Training promotes highly desirable produce production

March 2nd, 2018

By Doug LeDuc | Greater Fort Wayne Business Weekly

Two days of this year’s Local Food Week in Fort Wayne will be dedicated to helping northeast Indiana’s fruit and vegetable growers achieve their potential as highly desired sources of fresh produce.

The Plowshares Project has scheduled free farmer training for that purpose from 8:30 a.m. to 5 p.m. March 13 and 14 at the classic ballroom in the Walb Student Union Building of Indiana University-Purdue University Fort Wayne, 2101 Coliseum Blvd. E. in Fort Wayne. The first day of training is focused on “Wholesale Success: The Business of Scaling Up,” and the second day is focused on “Food Safety: Jump Start Your Food Safety System With a High Priority Checklist.”

The goal is to get northeast Indiana consumers better access to fresher, higher-quality fruits and vegetables, and to help the region’s economy grow by getting its produce dollars to rural neighbors instead of far-away farm corporations in Florida and California.

The training is “not just for established produce growers,” said Jain Young, who organized the training.

“If there are traditional corn and soybean farmers who might be thinking about going into produce, it’s for them as well,” she said. “It’s also good for people who do direct market, such as farmers market sales.”

Meeting the needs of produce buyers in a way that supports their values is fundamental to the creation of healthy, long-term business relationships, and an announcement explaining the training said it is important to understand who the customers are and what motivates them.

Maintaining good relationships requires communication and attention to details from contracts, pricing, demand trends and sequential planting to quality control, bunch sizes, labels, and lot codes, it said.

Specialty crop wholesale success training will be presented the first day by Atina Diffley, an organic farmer who authored the 2012 award-winning memoir, “Turn Here Sweetcorn: Organic Farming Works.”

Part of the instruction explains how to find wholesale buyers, understand their needs and ramp up fruit and vegetable production to meet their requirements.

“It’s good training for anyone interested in going wholesale,” Young said.

The second day of training is designed to help northeast Indiana farms of all sizes comply with the 2011 Food Safety Modernization Act, which became law in 2016.

The act established water-testing requirements for operations that sell more than $25,000 of produce annually. Compliance deadlines vary, based on sales volume, with the smallest farms covered by the act receiving the most time.

The act also establishes food-safety requirements for a variety farm-operation activities and requires some produce farmers to do on-farm safety certifications.

“There are a lot of exemptions,” Young said. “But, even though you might be exempt from being certified, you’re never exempt from liability.”

State-of-the-art equipment is not required for a food-safety mindset and the announcement explaining the training said putting some high-priority practices in place is a good way to jump-start development of a food-safety system.

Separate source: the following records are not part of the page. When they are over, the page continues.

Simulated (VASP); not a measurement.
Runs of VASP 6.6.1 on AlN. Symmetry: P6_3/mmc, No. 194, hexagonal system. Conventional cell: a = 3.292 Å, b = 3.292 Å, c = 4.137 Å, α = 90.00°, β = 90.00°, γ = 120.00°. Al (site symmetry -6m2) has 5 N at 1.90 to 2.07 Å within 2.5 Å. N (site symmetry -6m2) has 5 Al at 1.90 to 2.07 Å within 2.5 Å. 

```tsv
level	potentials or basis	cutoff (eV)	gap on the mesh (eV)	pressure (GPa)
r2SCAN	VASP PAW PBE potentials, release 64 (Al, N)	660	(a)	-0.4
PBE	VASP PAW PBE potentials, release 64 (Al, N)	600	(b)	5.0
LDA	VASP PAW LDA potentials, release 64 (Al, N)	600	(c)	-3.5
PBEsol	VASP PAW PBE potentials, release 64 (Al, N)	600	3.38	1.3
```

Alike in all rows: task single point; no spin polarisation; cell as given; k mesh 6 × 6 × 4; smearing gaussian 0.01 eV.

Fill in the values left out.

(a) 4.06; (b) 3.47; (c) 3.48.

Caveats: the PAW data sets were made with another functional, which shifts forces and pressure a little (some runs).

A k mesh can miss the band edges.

This workshop will discuss key areas of food safety and scale-appropriate ways to minimize risk and embed safe practices into your daily operations. The instruction also may satisfy some Food Safety Modernization Act staff training requirements.

A free food-safety binder for each farm registered for the second day of training will include food-safety plan templates, which can be customized to suit conditions on a specific farm, as well as food-safety action plans.

Each farm registered for the first day of training will receive a free copy of “Wholesale Success,” a manual of more than 300 pages covering best practices for local food marketing, packing, post harvest handling and safety, with crop-specific profiles for more than 100 crops.

Costs for the Specialty Crop Wholesale Success & Food Safety Training is offset by a grant from the U.S. Department of Agriculture. Registration can be done through Eventbright. The cost is $30 plus a $2.23 service fee for the two-day training and includes lunch and snacks.